Huntsman: Poster Child of the NH Primary

Yes, he is polling around 1 percent nationally. Yes, his campaign is almost $900K in debt. But when it comes to preserving the tradition of the nation’s first primary, Jon Huntsman has positioned himself at the front of the pack.

When the Huntsman campaign announced Thursday that the former governor would boycott the Nevada caucus if it threatened New Hampshire’s ‘first-in-the-nation’ status, five of the top seven GOP candidates were quick to follow suit.

Huntsman then took it one step further, announcing he would skip CNN’s Las Vegas debate entirely, instead hosting a Hopkinton, NH town hall. Huntsman’s campaign even tried to appeal to his GOP rivals, calling to join them in “avoiding typical hypocritical politics by paying lip service to New Hampshire, while campaigning in Nevada.”

As of now, Huntsman will be the only absent from the stage.

“This is a Vegas move,” Huntsman admitted Monday to CNN’s Piers Morgan. “But this is where you upend the traditional politics. I like where we’re going in New Hampshire. All the polls show we’re going up. We’re in low double digits. We want a steady, gradual, substantive rise, because that’s what the people of New Hampshire demand. And whoever makes it through the New Hampshire primary always bursts upon the political stage with viability.”

Huntsman spokesman Tim Miller is confident in the campaign’s strategy, telling ABC News: “New Hampshire has earned its traditional place as the first in the nation primary with an electorate that is uniquely engaged in the political process. Unlike Mitt Romney who has threatened New Hampshire by meddling in the calendar process encouraging other states to move up, Governor Huntsman is committed to New Hampshire maintaining this critical role.”

Huntsman has committed more than just support for Granite State tradition, relocating his campaign headquarters and most of his resources from Orlando, Florida to Manchester. Huntsman has hosted over 80 events in the state, and even took his campaign announcement on the road to tell Granite Staters face-to-face that he was running for president.

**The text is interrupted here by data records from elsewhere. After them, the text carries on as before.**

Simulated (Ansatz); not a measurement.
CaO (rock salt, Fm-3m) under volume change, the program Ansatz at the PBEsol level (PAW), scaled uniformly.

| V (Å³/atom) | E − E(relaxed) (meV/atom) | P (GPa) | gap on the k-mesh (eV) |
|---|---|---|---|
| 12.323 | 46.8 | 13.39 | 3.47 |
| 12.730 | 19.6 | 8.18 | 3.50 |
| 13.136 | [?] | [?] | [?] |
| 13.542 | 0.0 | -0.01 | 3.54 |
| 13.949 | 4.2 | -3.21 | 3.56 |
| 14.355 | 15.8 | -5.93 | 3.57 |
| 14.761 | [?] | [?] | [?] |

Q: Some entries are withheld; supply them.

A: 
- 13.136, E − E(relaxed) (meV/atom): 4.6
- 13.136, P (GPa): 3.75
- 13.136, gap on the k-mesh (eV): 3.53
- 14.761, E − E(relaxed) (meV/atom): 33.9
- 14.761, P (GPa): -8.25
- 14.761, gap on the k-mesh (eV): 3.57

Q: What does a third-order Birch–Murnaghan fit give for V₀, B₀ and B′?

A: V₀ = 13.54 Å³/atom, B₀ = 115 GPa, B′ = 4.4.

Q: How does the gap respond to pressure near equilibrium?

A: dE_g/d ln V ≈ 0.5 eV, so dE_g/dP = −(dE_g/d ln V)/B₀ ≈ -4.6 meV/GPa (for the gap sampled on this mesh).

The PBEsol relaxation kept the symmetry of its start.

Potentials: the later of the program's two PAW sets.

In forgoing Nevada, Huntsman is exposing weakness in the area which many expected him to thrive in. The former governor of Utah, who was beloved by Republicans and Democrats alike as manager of the state, has fallen to Mitt Romney both in local polling and finances. According to FEC filings, Romney raised over $658,000 in Utah while Huntsman raised $256,000.

On Monday, Huntsman became the first candidate to file in person for the New Hampshire primary ballot, signing his autograph along with a campaign catchphrase: “In the hunt-and only in N.H!”